Ocean carriers face an uphill struggle to push through steep and rapid rate hikes on the Far East-Europe trade this year as they did in 2012, according to industry analyst Alphaliner.
Hapag-Lloyd, which has just announced a rate increase of $750 per 20 foot container effective March 15, was the first carrier to file a similar increase last year, which kicked off a series of hikes that were “unprecedented in scale and haste.”
The cost of shipping a 20 foot container rose 170 percent from $700 to $1,900 between March and May 2012 following three back-to-back general rate increases.
“However, with current circumstances quite different from the situation last year, the likelihood of carriers successfully pulling off the move [in 2013] is low,” Alphaliner said.
The momentum is moving against carriers this year, with relatively weak load factors leading up to the Chinese Lunar Year and no capacity shortage.
Hapag-Lloyd’s rate announcement follows lackluster achievements in carriers’ last three attempts at boosting Far East-Europe rates.
Although cumulative rate increases were announced totaling $1,300, due to be applied on Nov. 1, Dec. 15 and Jan. 10, freight rates have risen by only $250 per TEU over the period, despite what is supposed to be a seasonal peak in the run-up to New Year holidays in the Far East.

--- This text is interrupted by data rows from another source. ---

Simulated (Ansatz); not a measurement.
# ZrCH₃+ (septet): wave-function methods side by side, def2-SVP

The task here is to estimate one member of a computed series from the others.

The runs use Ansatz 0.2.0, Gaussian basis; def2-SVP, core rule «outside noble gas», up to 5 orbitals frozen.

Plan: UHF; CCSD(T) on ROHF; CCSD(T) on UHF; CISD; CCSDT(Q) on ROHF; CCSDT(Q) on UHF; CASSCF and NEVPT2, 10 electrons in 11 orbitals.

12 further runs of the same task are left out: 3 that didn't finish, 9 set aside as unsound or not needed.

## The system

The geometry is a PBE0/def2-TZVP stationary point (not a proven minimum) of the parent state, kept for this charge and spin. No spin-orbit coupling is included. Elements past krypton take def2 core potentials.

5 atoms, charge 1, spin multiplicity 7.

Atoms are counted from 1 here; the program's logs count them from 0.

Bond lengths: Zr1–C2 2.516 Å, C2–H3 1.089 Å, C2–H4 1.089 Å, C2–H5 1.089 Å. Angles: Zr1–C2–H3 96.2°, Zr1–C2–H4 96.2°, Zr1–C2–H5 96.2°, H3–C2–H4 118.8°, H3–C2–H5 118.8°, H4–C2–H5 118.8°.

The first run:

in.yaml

The rate increases have been tentative, followed by rapid erosion as competition has forced carriers to scale back their announced level.
The latest general rate increase “can be viewed as a tactical defensive move by carriers to preempt further rate erosion after the holidays in mid-February,” Alphaliner said.
With current spot rates $500 per TEU higher than during the same period last year there is little to justify any significant rate hike this time, according to the analyst.